People in Senegal, Mali, Ivory Coast, and Madagascar can use a service called Orange Money to send and receive money through their mobile phones. Likewise, mobile phones can be used to pay insurance premiums in Ghana and Nigeria, to prepay for electricity in Rwanda, and to undertake debit card transactions in Zambia and South Africa. And practically everybody in Kenya who owns a mobile phone has heard of m-pesa, a mobile-phone-based money-transfer service that has thousands of agents around the country and is doing for people in Nairobi and the Kenyan countryside what a traditional bank’s ATMs do for people in the developed world.
All of this activity might suggest that mobile financial services, which are embryonic in most parts of the world, have become a mature market on the African continent, particularly in sub-Saharan Africa. That’s not quite true. Although there has been a surge of mobile-money use in sub-Saharan Africa—a surge that has generated a lot of interest and prompted us to write this report—even in this region, mobile-money services are really just getting started.

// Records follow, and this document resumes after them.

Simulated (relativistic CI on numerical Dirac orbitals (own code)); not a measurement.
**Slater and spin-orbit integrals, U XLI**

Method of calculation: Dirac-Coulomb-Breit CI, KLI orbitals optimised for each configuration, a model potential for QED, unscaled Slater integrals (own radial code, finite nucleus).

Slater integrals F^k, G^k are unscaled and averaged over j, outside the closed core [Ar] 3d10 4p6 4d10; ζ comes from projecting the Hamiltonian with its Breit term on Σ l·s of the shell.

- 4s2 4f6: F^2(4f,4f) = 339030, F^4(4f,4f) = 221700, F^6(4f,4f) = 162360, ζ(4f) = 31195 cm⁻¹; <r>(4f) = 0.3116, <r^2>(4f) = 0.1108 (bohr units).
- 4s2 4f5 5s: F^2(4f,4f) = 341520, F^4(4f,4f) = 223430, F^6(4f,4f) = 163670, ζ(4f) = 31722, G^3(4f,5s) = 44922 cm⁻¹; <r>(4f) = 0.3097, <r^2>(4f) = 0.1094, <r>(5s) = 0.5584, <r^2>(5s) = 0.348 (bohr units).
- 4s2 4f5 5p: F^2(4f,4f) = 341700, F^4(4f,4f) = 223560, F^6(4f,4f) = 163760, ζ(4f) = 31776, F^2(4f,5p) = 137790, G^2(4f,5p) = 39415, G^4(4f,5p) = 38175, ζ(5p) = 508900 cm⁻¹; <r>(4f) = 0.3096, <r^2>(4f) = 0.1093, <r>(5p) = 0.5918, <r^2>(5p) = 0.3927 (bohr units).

Further, as is the case with all high-potential new markets, too many vendors are competing for what is still a small pie; almost certainly, many of these vendors will not survive. (For an overview of the two main types of mobile financial services, see the sidebar “Mobile Bank Accounts Versus Mobile Wallets.”)
But although the exact shape of the market remains to be determined, African banks and mobile-network operators (MNOs) cannot afford to ignore mobile financial services.
In Africa, mobile financial services won’t primarily be an add-on used by an already “banked” population; rather, for most Africans, taking the mobile route will be their first experience with formal financial services. Indeed, for the many people who are “unbanked” in sub-Saharan Africa or are using only informal financial services, a mobile financial service may be their main means of accessing formal banking services for years to come.
A bank or MNO that isn’t active in the mobile-financial-service market runs the risk of becoming less and less relevant and of failing to capture the long-term value that would come from business model innovation.